Oscar nominees have been announced

Remember, there are now ten…TEN nominees for the Best Picture category. About five too many, I think. Maybe some of them should be combined so we can get back a more manageable number. For instance, Up and Up in the Air can be, simply, Up Up in the Air. And I like the idea of Precious Inglourious Basterds. Seriously, with as many as ten films up for Best Picture, one can easily eliminate about three or four from contention from the get-go. Don’t we all know it’s down to Precious, Inglourious Basterds, and Avatar?

Of course, everybody knows this change for what it is. The film industry wants to have those five other films bear the stamp, “the Academy Award nominated…”, for these next five weeks. And the Academy wants the hype.

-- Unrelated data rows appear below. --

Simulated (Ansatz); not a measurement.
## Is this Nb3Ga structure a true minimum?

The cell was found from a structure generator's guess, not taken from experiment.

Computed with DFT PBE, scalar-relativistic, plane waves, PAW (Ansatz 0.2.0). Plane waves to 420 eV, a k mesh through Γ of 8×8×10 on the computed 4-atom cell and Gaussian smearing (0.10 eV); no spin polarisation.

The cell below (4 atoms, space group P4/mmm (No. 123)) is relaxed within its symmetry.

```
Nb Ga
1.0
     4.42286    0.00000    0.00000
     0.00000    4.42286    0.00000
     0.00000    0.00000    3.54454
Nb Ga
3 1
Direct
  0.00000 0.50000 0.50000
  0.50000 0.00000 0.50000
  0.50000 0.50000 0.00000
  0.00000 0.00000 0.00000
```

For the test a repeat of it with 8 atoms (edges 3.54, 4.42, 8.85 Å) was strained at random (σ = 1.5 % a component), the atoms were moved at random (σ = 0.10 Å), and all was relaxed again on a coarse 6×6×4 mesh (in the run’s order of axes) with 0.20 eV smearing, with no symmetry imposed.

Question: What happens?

Let’s see what else piques some interest: Up is in two categories, both Best Picture and Best Animated Feature. This has happened before, right? And who the fuck has seen The Secret of Kells? I haven’t, and the thing’s been around for two years.

Hey, we have TEN fucking films up for Best Picture, but only three have been nominated for Best Makeup. None of them are Best Picture contenders. How does that work? Exactly how does a film manage to earn Best Picture and not have decent enough makeup to be nominated in that category? And when is the Academy going to tackle the issue of what, exactly, constitutes “makeup.” Does it have to be greasepaint and eyelashes? Or can it also include CGI? I mean, look at these fat, pasty fucks:

pre-CGI

And now look at them. Mmmmmm…that’s some sexy blue meat there.

post-CGI

Why Avatar got a nod for Original Score is beyond me. And Randy Newman needs to take a rest from scoring animated features. “I’m just ah frahg, treated like a dahg/But kiss me and see, what a good frin’ ah kin be.” Rooty toot toot. Bleah. Still, Newman is probably the best thing about that dumb cartoon.

28 thoughts on “Oscar nominees have been announced”

  1. as if the Grammies weren’t puke-making enough. The unabashed self-hype makes you wish for the days of George C. Scott and Sasheen Littlefeather.

  2. District 9 made the list!? Holy cow. At least bumping to 10 breaks up the midcult seriousness a little.

    Bet you a buck that Hurt Locker grabs it.

  3. That’s another thing that puzzles me. Hurt Locker came out in October 2008. Why was it not in the list last year? Is this a new trend? Just release a film in Europe, let it grow some legs, build a rep, then release it in America a year or more later and BOOM-O! (not so) instant Oscar material!

    Keep your dollar reynolds, as Hurt Locker ain’t gonna win Best Picture. And I can’t see Bigelow getting Best Director over Cameron (though I’d like to see that). Maybe Original Screenplay (though really I’d like that to go to Tarantino).

  4. The Hurt Locker played four or five international film festivals in 2008 but was not released in the US until June 2009. The Hurt Locker won the Producers Guild Award for best film and Bigelow won the Directors Guild Award. That film has won nearly every critic’s award you can throw at it. SAG ignored Avatar altogether, and Cameron’s “screenplay” did not receive an Oscar nomination (nor did any of the “actors”). Except for a few technical awards, Avatar is toast. I was pleased for In the Loop, The Messenger, and, especially, District 9 (which was robbed in the make-up category); yet I was equally perplexed by the love for A Serious Man (then again it is Hollywood we are talking about). Mo’nique will win the only award for Precious. Waltz will carry Tarantino’s flame forward. Meryl Streep will once again be robbed for being so much better than every other actor (male or female) in Hollywood. Sandra Bullock gave a million dollars to Haiti (and 200+ million to Hollywood), so she will walk away with a trophy (maybe two if the Razzies have their way). Here’s hoping The White Ribbon walks away with two awards (best cinematography hands down). But I’m sure Avatar will win best cinematography, which makes about as much sense as giving that award to Up.

  5. And Jeff Bridges, good god, the dude is going to walk home among the tumbling tumble weeds with his very own Oscar. That is going to be beautiful, man.

  6. Predictions:

    Best Picture: The Hurt Locker
    Best Director: James Cameron (in this way, the academy can honor Cameron’s commercial steamroller without elevating the silly story to “best picture” status)
    Best Actor: Jeff Bridges
    Best Actress: Sandra Bullock (she’s likable and perky, despite the dreck she appears in)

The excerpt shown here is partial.